By Roger Barbee
Our small mill house in south central North Carolina had a large kitchen that was the hub of our lives. We cooked there, watched television there, ate there, napped there, and socialized there. It was a well-used room especially during the cold months because the clunky oil stove provided the only heat and comfort. On the south wall was a large cabinet with a sink, a white porcelain one that was part drainboard. Above the sink was a double window that looked over our back yard and the chinaberry tree that grew next to the back alley. I spent hours in that tree, climbing and exploring it and life–a haven of sorts for a boy. But it is that window facing south that is etched in my memory.
Not much snow fell in that part of the world, but one year during the mid 1950’s, when I was ten or twelve years old, a southern, wet snow blanketed our world. No school was one benefit, but also the snow offered a chance to earn some money by shoveling walkways.
Putting on as much clothing as possible and grabbing some old shocks to use as gloves, I told my mother that I was going to my friend Michael’s house because he had shovels we could use to move snow. Having her approval to go, I ignored her other command: Not to let my small, white dog go with me.
Sergeant was a medium sized mixed breed. He and I travelled our town together and we played in our back yard. He was all a growing boy needed on such a day, so off we trampled to Mike’s house only two streets away. Sergeant played as we navigated the deep snow, and Mike was outside waiting for me. Giving me a shovel, he had already gotten us our first customer at a mill house just across the street from his. Sergeant came along, but as we began shoveling the walkway, he lost interest in our labor and explored for something of more interest. Intent on the work and the excitement of earning some money, I forgot him until I heard his painful yelp. Looking down Chestnut Street, I saw his body lying in the middle of tracks in the snow left by the oil truck that had run over him.

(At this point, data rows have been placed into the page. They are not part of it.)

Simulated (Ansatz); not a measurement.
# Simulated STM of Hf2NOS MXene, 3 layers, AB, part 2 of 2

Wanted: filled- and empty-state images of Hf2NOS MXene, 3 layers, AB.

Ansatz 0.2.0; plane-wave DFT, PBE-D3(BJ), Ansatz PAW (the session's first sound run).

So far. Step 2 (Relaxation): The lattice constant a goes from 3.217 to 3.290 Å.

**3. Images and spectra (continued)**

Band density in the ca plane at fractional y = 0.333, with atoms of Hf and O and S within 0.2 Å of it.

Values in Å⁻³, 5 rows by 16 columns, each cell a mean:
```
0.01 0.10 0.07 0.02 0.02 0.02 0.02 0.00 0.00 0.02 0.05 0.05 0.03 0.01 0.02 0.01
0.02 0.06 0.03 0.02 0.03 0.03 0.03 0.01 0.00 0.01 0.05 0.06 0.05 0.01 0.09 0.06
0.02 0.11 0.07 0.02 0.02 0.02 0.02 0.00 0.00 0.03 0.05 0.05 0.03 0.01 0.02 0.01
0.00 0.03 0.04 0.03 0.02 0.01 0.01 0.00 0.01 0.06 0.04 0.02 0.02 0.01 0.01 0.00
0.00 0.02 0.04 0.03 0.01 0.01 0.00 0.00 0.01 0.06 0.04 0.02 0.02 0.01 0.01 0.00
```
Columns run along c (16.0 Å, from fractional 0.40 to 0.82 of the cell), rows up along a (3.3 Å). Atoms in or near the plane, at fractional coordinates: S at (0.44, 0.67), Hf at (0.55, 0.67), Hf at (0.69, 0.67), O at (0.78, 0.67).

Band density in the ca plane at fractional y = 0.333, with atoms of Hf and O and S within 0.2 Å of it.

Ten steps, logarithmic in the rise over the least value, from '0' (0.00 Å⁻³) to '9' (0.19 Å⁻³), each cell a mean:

Michael helped me put Sergeant in a small wagon of his I pulled the wagon holding my mangled dog across ruts and slush the two long blocks to my home, all the way wishing so much for the load to lighten. As I neared our house, I looked up to see my mother standing on the porch. She did not scold me but helped me bury Sergeant behind the garage. I built a cross from discarded lumber, painted it a green, and mis-spelled his name when I wrote it in white.
The day that had begun so promising was now dark. Even the exciting and rare white snow now seemed dirty to me. All of it my fault for not obeying my mother. But the grief of that day was only the beginning. For the next two or three days, until the southern sun melted the snow, I would stand at the kitchen window looking out towards the chinaberry tree that held a cruel reminder for me: Around its base were Sergeant’s tracks in the snow telling of where he had played and the price he had paid for my disobedience and lack of responsibility.
Rick Bragg describes some memory as being like a “dark room full of razor blades.” That window is my darkened room. Even years later, if I looked out that window toward where the chinaberry tree had stood, my failure to Sergeant would arrive like a darkened room.
Just a kitchen window opened to the south, but a window revealing a costly shortcoming.